United States v. Mulkern
854 F.3d 87
| 1st Cir. | 2017Background
- Defendant Brian Mulkern pled guilty to possessing ammunition as a felon under 18 U.S.C. § 922(g)(1); sentencing court applied the ACCA mandatory-minimum because it found three prior qualifying convictions.
- The government relied on two prior Maine burglary convictions (undisputed) plus a 2001 Maine robbery conviction and a 2004 Maine drug‑trafficking conviction to reach the ACCA threshold.
- ACCA requires three prior convictions for either violent felonies (force clause) or serious drug offenses; courts use the categorical or modified‑categorical approaches when statutes are divisible.
- The parties agreed Maine statutes at issue are divisible, so the court applied the modified‑categorical (Shepard‑documents) analysis to identify the specific predicate offenses.
- The Maine robbery statute (17‑A § 651(1)) allowed conviction based on a variety of subparts; Maine case law (Raymond) holds that “any physical force” suffices for robbery.

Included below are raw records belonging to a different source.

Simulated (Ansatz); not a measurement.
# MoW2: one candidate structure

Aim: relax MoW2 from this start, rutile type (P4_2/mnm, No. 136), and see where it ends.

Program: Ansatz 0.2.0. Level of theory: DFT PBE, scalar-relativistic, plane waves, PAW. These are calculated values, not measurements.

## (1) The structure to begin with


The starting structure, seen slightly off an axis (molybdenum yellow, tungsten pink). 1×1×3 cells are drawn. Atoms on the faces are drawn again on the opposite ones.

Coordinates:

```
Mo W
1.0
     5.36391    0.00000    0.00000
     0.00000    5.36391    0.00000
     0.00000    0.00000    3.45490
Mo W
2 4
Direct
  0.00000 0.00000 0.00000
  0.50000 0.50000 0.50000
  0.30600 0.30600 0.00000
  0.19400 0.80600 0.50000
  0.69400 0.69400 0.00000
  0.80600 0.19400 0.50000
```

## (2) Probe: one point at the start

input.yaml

- The Maine trafficking statute (17‑A § 1103 / § 1101(17)) criminalizes several means of trafficking and separately criminalizes possession of ≥2 grams of heroin; the statute does not require an element of intent to distribute for the quantity‑based provision.
Issues
| Issue | Plaintiff's Argument (Mulkern) | Defendant's Argument (Government) | Held |
|---|---|---|---|
| Whether Mulkern’s 2001 Maine robbery conviction is an ACCA "violent felony" under the force clause | Raymond shows Maine robbery can be based on de minimis force; thus the Maine offense does not require "force capable of causing physical pain or injury," so it is not an ACCA violent felony | The plea and indictment show conviction under a subpart requiring "use of physical force" (§ 651(1)(C)); that use of force satisfies ACCA's force clause | Held: Not an ACCA predicate. Maine law (Raymond) treats "any physical force" as sufficient; that can be de minimis and therefore falls short of Johnson I's requirement of force capable of causing physical pain/injury. |
| Whether Mulkern’s 2004 Maine trafficking conviction (possession of ≥2g heroin) is an ACCA "serious drug offense" (i.e., "involving" possession with intent to distribute) | The statute permits conviction based solely on possession of the specified quantity; Shepard docs do not show intent to distribute, so it does not "involve" intent to distribute for ACCA purposes | The statute's label "trafficking" and the 2‑gram threshold permit an inference that the offense involves intent to distribute | Held: Not an ACCA predicate. Taylor bars reliance on state labels; the 2‑gram threshold is too small to permit a reliable inference of intent to distribute, and the government failed to meet its burden. |
Key Cases Cited
- Johnson v. United States, 559 U.S. 133 (2010) (defining "physical force" in ACCA force clause as force capable of causing physical pain or injury)
- Taylor v. United States, 495 U.S. 575 (1990) (categorical approach; state labels cannot determine ACCA applicability)
- Shepard v. United States, 544 U.S. 13 (2005) (limited set of documents for modified‑categorical approach)
- Mathis v. United States, 136 S. Ct. 2243 (2016) (analysis of divisible statutes and modified‑categorical approach)
- Moncrieffe v. Holder, 133 S. Ct. 1678 (2013) (categorical approach principles)
- McKenney v. United States, 450 F.3d 39 (1st Cir. 2006) ("involves" is broader than "has as an element")
- Raymond v. State, 467 A.2d 161 (Me. 1983) (Maine holds "any physical force" suffices for robbery)
- Brandon v. United States, 247 F.3d 186 (4th Cir. 2001) (declining to infer intent to distribute from moderate quantity thresholds)
- United States v. James, 430 F.3d 1150 (11th Cir. 2005) (example of inferring intent to distribute from large quantity ranges)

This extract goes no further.